With the development of machine learning, it has gradually been applied to the analysis of extremist content and sentiments. Ferrara et al. [5] applied machine learning techniques on social media text to detect the interaction of extremist users. The proposed system has experimented on a set of more than 20,000 tweets generated from extremist accounts, which were later suspended by Twitter. The main emphasis was on three tasks, namely: (i) detection of extremist users, (ii) identifying users having with extremist content, and (iii) predicting users response to extremists postings. The experiments are conducted in two dimensions, i.e. time- independent and real-time prediction tasks. An accuracy of about 93% is achieved with respect to extremist detection.

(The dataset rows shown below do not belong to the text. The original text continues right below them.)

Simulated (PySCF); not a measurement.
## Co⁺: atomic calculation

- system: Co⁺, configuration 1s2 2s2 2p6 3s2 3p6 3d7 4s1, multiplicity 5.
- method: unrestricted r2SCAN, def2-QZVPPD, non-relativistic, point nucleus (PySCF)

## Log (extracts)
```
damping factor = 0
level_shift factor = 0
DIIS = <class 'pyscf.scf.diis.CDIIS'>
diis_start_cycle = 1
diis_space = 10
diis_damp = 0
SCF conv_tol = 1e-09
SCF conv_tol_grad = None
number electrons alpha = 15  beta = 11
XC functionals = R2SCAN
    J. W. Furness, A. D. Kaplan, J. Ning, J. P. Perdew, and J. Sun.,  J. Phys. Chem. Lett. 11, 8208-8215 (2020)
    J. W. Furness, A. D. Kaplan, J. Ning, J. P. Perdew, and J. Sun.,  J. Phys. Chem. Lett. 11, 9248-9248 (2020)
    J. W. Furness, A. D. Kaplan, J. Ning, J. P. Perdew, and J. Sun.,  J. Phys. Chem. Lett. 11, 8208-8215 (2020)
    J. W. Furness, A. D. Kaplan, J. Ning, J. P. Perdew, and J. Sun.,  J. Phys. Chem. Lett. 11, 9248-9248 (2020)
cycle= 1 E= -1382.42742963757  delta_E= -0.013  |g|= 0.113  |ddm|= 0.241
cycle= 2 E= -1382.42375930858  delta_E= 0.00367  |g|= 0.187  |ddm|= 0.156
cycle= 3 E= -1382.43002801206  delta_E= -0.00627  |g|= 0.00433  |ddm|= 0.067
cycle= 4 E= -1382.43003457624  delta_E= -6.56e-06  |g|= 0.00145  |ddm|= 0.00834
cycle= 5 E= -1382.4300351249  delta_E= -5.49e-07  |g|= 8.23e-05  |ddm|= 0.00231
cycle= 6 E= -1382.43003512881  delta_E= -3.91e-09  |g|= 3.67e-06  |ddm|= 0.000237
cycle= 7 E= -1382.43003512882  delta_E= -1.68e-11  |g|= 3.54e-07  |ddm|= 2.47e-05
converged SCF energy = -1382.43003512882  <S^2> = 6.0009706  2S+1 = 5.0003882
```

With the same purpose, a machine learning-based technique is proposed by [7] for classifying of extremist affiliations. The Naïve Bayes algorithm is applied with the classical feature set. The system is based on the classification of user reviews into positive and negative classes with less focus on identifying, which sentiment class (positive or negative) is associated with extremist communication. In contrast to Ferrara et al. [5] work, which mainly emphasizes on the classification extremists affiliations on

skewed data; their method applies NB algorithm on balanced data giving more robust results. However, the overall dependencies in the sentence are not considered. This issue can be handled by applying deep learning models based on word embedding features. Hybrid approach for developing sentiment-based applications have received considerable attention of researchers in different domains, such as business, health-care and politics. In such approaches, different features of supervised, unsupervised and semi supervised techniques are adopted.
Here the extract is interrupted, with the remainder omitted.